Some of Canada’s real estate trusts are adding more protections and opening up more avenues of recourse for dissatisfied investors, according to a Financial Post
Last year, ReoCan Real Estate Investment Trust, Canada’s largest REIT, added investor protections like an “oppression remedy” to ensure fair treatment to its unit holders. Other REITs, such as Allied Properties REIT and Boardwalk REIT, have recently followed suit.
More and more REITs are adding investor protections largely because of public pressure from the Canadian Coalition for Good Governance, according to the Financial Post.
Last year, the CCGG issued a statement that investors’ rights at most REITs weren’t up to the standards of corporations. The CCGG said the declarations of trust in many REITs left “significant gaps” in investor protection.
Most REITs – unlike corporations – aren’t governed by the protections enumerated in the Canada Business Corporations Act.

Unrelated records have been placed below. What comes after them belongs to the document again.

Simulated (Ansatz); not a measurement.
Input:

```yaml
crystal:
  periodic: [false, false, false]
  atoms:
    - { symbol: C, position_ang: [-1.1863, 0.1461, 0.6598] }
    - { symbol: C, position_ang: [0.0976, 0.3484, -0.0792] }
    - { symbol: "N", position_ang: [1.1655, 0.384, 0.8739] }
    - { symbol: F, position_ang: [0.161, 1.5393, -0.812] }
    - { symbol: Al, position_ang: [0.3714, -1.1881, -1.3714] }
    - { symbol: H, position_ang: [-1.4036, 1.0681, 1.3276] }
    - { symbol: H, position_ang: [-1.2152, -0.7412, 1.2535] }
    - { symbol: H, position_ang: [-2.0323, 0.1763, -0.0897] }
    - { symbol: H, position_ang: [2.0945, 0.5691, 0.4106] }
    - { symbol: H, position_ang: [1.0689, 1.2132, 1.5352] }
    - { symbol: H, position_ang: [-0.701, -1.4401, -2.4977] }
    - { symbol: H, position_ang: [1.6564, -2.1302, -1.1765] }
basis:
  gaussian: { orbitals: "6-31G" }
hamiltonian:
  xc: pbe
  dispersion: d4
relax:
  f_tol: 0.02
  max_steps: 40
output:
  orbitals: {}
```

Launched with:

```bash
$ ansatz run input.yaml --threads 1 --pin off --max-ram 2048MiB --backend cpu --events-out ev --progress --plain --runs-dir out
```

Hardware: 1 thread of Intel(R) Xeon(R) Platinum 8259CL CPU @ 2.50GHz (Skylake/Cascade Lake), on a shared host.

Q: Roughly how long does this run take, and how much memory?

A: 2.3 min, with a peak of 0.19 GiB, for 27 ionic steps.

“CCGG believes that unit holders of REITs and other public business trusts should have the fundamental rights and remedies that are available to shareholders of public corporations,” Stephen Erlichman, executive director of the CCGG, told the Financial Post
But REITs appear to be catching up. Erlichman told the Financial Post that nearly a third of the 19 business trusts in the S&P/TSX Income Trust Index have recommended amending their declarations of trust to expand investor rights.
“We hope that other public trusts follow their lead,” he said.